When I first knew Paris as a youth in 1822, the most famous place for a fish dinner was the Rocher de Cancale, in the Rue Montorguiel. It was then and had for eighteen or twenty years before been kept by M. Baleine, aided by Madame Beauvais.
In the sixth volume of the “Almanach des Gourmands,” published in 1808, it is stated that this famous restaurant was in that year frequented by Russian princes, German barons, and the élite of diplomatic society, who then ordered dinners at ten, fifteen, and eighteen francs per head, without wine. The cook at this period was said to be one of the best in Paris, and the reputation of the house continued till 1840, and even later. You were always sure to find the finest and freshest fish at the Rocher de Cancale; and the poultry, and meats, and game were also of the choicest. But the year 1848, which upset the Orleans dynasty, ruined this famous establishment, and it is now only numbered as a thing of the past.
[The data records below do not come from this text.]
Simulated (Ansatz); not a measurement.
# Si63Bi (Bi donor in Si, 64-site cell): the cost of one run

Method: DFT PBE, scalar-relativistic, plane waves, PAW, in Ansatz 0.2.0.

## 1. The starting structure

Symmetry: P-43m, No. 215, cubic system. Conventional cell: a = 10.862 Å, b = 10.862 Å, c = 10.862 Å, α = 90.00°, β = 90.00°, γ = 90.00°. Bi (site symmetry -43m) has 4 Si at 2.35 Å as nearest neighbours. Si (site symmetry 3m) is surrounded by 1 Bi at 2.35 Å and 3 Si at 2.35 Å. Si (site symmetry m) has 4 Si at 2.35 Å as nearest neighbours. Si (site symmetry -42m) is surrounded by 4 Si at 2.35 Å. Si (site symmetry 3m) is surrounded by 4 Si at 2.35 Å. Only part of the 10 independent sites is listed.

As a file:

I remember dining there with a party of six persons in the year 1828, the bill for our dinner amounted to 450 francs, or 75 francs per head, including wine. The dinner principally consisted of divers kinds of fish and game. From this dinner, composed of a bisque or French soup, with fillets of turbot and various entrées of fish and game, every one of the party rose hungry. On this occasion some Chateau Margaux was ordered, said to be in bottle from 1789, a period of thirty-nine years, for which a charge of fourteen francs per bottle was made. But this would now be considered a bagatelle, as at several of the restaurants in Paris there is Chateau Margaux charged at twenty and twenty-five francs per bottle, not a quarter so old as the wine of which I speak.
The most expensive part of the 1828 dinner was the fish, and not the wine. M. Ferdinand Fayot, in his “Treatise de la Table particulière de M. Talleyrand,” relates the following anecdote of an abbé who was wont to frequent the Rocher de Cancale for its fish:—
“A certain abbé, who was uncommonly fond of fish, often visited the Rocher de Cancale. Upon one occasion, having dined copiously of salmon, a heavy indigestion was the consequence. Three days afterwards, whilst saying mass, the idea of the fish came across his mind, and, instead of saying the mea culpa of the Confiteor, he was heard to repeat, in striking his breast, ‘Ah, le bon saumon! ah, le bon saumon!’”
CHAPTER IX.
THE ROAST.
The definition given of the word roast in the “Dictionnaire des termes du vieux François,”[15] is a very curious one. Here it is:—“Rost et raust du rosty. Ce mot vient de rusticus parceque le feu noirci, et brule la viande comme le soleil qui hâle le visage des paysans.” Anything more futile, trivial, and far-fetched than this it were impossible to conceive; yet a person daily accustomed to lexicographic studies will simply smile at meanings so forced and strained—meanings very common, however, with dictionary makers and lexicographers.